But behind the scenes, the former Knesset member has been waging equally fierce battles in court against a woman accusing him of sexual misconduct, and another who published a Facebook post describing allegedly improper behavior on his part, which he denies.

Last July, the D.C.-born rabbi, 49, filed a libel suit against two women who belong to his close-knit community of Modern Orthodox, English-speaking immigrants in Beit Shemesh. The women both worked closely with Lipman in 2011 on the issue that launched his political career: advocating for women and girls harmed by violent religious extremists in the city, some 30 kilometers (18 miles) west of Jerusalem. 

According to court documents, Lipman’s lawsuit charges that comments the two women posted on a private Facebook group about alleged sexual misconduct by him damaged his reputation and harmed his career. His lawsuit asks for 100,000 shekels ($30,850) from each woman in compensation. Both women are in their 50s and married mothers.

Last November, the first woman named in Lipman’s libel action filed a sexual harassment countersuit against him for his behavior before and during his time in the Knesset, asking that he pay her 120,000 shekels in compensation.  

Then-MK Dov Lipman in the Knesset listening to his Yesh Atid leader Yair Lapid in 2014. Then-Likud MK Moshe Feiglin is on the left.Michal Fattal

Lipman’s Facebook page still identifies him as a “politician,” though technically that hasn’t been true for six years. In 2015, Lipman’s three-year Knesset stint ended after his party – Yair Lapid’s centrist Yesh Atid – didn’t win enough seats to keep him in the parliament. In 2018, after three years of continued advocacy for the party, serving as its “English speakers’ representative,” he and Yesh Atid suddenly severed ties. At the time, Lipman, a married father of four, announced he had left Yesh Atid for “personal” reasons, and a spokesman for the party announced “it has been decided that Dov Lipman will no longer represent or be active in the party.”
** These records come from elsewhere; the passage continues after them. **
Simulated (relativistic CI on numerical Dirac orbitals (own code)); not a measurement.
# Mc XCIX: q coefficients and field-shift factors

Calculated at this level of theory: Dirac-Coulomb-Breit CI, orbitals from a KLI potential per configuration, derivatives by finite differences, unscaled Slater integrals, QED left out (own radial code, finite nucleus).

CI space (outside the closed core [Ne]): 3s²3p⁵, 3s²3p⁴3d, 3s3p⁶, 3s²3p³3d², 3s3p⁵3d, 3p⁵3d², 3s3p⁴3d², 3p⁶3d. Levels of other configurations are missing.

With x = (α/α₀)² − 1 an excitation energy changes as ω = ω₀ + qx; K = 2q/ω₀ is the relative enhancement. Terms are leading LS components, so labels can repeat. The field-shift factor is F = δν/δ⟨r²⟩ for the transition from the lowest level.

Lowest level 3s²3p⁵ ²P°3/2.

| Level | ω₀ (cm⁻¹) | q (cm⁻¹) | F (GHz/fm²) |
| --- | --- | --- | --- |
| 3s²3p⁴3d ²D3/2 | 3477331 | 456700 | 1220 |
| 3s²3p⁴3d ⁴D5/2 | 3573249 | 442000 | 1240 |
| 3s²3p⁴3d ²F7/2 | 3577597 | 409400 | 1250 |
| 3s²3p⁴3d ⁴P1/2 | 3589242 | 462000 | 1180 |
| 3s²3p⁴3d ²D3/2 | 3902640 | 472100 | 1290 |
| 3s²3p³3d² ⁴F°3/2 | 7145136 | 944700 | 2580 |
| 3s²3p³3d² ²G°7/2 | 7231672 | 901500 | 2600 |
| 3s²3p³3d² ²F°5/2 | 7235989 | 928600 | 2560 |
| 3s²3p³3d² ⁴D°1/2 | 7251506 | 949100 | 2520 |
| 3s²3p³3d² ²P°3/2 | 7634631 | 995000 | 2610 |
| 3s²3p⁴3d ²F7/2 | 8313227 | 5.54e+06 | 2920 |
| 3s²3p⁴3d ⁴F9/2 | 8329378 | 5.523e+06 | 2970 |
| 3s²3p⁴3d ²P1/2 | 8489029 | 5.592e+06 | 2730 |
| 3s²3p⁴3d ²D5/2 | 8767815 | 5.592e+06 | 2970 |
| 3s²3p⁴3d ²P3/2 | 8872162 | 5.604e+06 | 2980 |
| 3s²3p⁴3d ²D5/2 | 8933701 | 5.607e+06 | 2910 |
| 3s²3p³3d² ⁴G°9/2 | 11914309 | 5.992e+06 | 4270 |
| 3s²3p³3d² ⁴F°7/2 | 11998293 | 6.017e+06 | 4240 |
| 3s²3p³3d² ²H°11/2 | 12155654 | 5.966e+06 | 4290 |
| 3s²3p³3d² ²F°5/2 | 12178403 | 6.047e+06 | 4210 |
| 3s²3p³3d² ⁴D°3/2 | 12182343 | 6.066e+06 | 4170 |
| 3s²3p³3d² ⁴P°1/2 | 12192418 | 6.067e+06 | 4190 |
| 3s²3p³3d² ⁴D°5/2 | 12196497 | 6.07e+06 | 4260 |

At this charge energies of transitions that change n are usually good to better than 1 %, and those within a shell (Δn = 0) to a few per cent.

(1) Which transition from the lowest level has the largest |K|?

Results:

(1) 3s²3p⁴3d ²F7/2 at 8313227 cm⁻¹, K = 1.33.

The women’s legal response in the libel suit, part of the court documents, contains text messages exchanged between Lipman and one of the women. In one of them, the rabbi acknowledges that it was the allegations of misconduct that was responsible for his sudden break with Yesh Atid. “I have suffered immensely for my behavior,” Lipman wrote in the text message. “I stepped down from Yesh Atid which I had given 5 years to.”